What is Unconscious Bias?
The Equality Challenge Unit defines this as implicit bias happening by our brains making incredibly quick judgments and assessments of people and situations without us realizing. These can be influenced by our background, cultural environment, and personal experiences, and results in feelings and attitudes towards others based on race, ethnicity, age, appearance, accent, etc. Also termed as implicit social cognition, it includes both favorable and unfavorable assessments, activated without an individual’s awareness or intentional control. It is important to distinguish these from the known biases, that people can often conceal for the fear of being politically incorrect.
Are these unconscious biases hardwired into our brains as an evolutionary response, or do they emerge from assimilating information that we see around us? These kinds of bias are a result of our upbringing, where we’ve grown up, the social structure that we have been a part of, what kind of people and social groups we have been exposed to, what kind of ideas have had an impact on us, and what we see in media around us. Stereotypes are one such kind of implicit bias, where certain groups of people can be labeled by comments such as “all teenagers are lazy”. Experiments have shown that the brain categorizes people by race in less than one-tenth of a second, about 50 milliseconds before determining sex.
Why is it important to think about Unconscious Bias?

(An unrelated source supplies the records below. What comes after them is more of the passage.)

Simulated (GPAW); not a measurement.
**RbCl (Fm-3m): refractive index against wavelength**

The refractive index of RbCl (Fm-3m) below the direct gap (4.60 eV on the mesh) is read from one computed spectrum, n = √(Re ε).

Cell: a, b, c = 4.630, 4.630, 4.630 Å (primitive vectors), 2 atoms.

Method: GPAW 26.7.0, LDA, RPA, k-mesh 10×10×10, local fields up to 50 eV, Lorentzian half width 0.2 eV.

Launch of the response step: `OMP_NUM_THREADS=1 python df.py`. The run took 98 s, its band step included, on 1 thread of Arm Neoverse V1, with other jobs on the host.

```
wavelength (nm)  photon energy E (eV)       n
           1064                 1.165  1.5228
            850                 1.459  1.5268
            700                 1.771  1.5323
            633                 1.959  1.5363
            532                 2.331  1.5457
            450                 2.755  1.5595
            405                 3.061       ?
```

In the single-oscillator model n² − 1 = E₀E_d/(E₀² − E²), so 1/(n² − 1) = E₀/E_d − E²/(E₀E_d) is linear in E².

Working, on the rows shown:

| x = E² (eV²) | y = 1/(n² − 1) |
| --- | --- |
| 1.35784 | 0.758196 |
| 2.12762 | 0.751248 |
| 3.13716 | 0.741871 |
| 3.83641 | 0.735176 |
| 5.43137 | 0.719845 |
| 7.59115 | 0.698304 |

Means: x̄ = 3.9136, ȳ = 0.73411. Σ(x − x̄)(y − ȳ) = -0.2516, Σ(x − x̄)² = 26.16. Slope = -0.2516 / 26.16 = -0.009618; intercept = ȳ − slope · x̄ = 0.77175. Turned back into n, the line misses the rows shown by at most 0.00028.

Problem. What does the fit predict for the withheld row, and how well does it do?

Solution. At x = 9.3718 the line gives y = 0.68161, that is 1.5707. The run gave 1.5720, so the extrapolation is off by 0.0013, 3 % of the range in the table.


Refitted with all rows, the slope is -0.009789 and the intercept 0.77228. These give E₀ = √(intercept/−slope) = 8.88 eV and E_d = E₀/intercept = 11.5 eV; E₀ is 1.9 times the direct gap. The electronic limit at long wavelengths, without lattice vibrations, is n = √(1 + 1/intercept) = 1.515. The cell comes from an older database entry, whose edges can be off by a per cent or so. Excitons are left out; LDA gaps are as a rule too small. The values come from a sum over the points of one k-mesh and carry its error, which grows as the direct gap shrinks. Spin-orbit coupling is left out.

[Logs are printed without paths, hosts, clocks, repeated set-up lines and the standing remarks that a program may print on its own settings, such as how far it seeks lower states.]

Unconscious bias can affect workplaces and organizations. It can introduce unintentional discrimination and result in poor decision-making. Unconscious Bias can be a huge setback in creating a truly diverse and inclusive workplace. It has been shown that such biases can have an impact on recruitment, mentoring and promotions. This can hamper equal opportunities for women in terms of selection and progression to a high-level management and leadership role.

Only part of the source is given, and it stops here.